Leslie Hewitt in Collaboration with Bradford Young

Leslie Hewitt in Collaboration with Bradford Young

The Menil Collection

Leslie Hewitt in collaboration with Bradford Young, Untitled (Structures), 2012. Production still. Courtesy of the artists and Lucien Terras, Inc.

January 25, 2013

Untitled (Structures): Leslie Hewitt in Collaboration with Bradford Young
A new film installation inspired by Civil Rights-era photographs in the Menil Collection

January 26–May 5, 2013

The Menil Collection
1511 Branard St
Houston, TX 77006

www.menil.org

Untitled (Structures): Leslie Hewitt in Collaboration with Bradford Young is a meditation on the distance in time that separates us from the Civil Rights era. The Menil Collection has commissioned this film installation in partnership with the Des Moines Art Center and the Museum of Contemporary Art, Chicago.

Untitled (Structures): Leslie Hewitt in Collaboration with Bradford Young will be on view at the Menil from January 26 through May 5, 2013.

According to Menil Curator Michelle White, Leslie Hewitt drew inspiration for the work from the museum’s holdings of Civil Rights-era photographs (a gift to the Menil from Adelaide de Menil and the late anthropologist Edmund S. Carpenter). Searing, poignant, and timeless, the photographs—by Bob Adelman, Dan Budnik, Bruce Davidson, Elliott Erwitt, Leonard Freed, Danny Lyon, and Charles Moore—document the long struggle for civil rights and racial equality in the United States. “I am thrilled that we were able to facilitate the creation of a new work based on this important archive of photographs here at the Menil,” stated White. “Their power provides a provocative basis to discuss the contemporary relevance of such events and images from past decades.”

The result of two years of research, Untitled (Structures) comprises images recorded on 35mm film at locations in Chicago and Memphis as well as various sites in Arkansas. The buildings and spaces chosen for the film (such as Clayborn Temple and the Universal Life Insurance Building in Memphis and the headquarters of Johnson Publishing in Chicago) are associated with the Great Migration and the Civil Rights movement but are often relatively nondescript. The images, assembled without a soundtrack or narrative, are projected side-by-side on two screens in the gallery on a 16-minute loop.

According to Hewitt, both the choice of sites and the pace of the film are meant to slow the viewer’s perception of time and encourage reflection on architectural spaces and landscapes where events of the still-recent past risk being forgotten. Said the artist: “We were like urban archaeologists, finding traces of history in the density of contemporary life.”

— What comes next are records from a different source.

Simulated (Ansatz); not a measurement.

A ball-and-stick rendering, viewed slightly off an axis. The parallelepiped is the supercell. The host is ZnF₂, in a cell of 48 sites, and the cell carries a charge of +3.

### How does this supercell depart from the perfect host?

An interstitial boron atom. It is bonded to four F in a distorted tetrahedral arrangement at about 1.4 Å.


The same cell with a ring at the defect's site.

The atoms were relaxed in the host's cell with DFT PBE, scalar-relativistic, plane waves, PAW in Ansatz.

“This exhibition is a natural project for us,” stated Josef Helfenstein, director of the Menil Collection, “given the significance to us of our photographs from the Civil Rights era, which are an irreplaceable record of great social transformations in process. Untitled (Structures) now makes its own contribution—contemplative and analytic—to this visual tradition.”

About the artists
Leslie Hewitt studied at the Cooper Union for the Advancement of Science and Art, the Yale University School of Art, and New York University, where she was a Clark Fellow in the Africana and visual studies programs. She was included in the 2008 Whitney Biennial and has held residencies at the Studio Museum in Harlem and the Museum of Fine Arts, Houston. She was most recently a fellow at the Radcliffe Institute for Advanced Study at Harvard University.

A native of Louisville, Kentucky, Bradford Young received his Bachelors of Arts and MFA from Howard University. As a documentary cinematographer his credits include Eventual Salvation, directed by Dee Rees, which won the 2007 Sundance Documentary Fund, and the 2007 Tribeca All Access Creative Promise Award. Other documentaries include Alicia in Africa.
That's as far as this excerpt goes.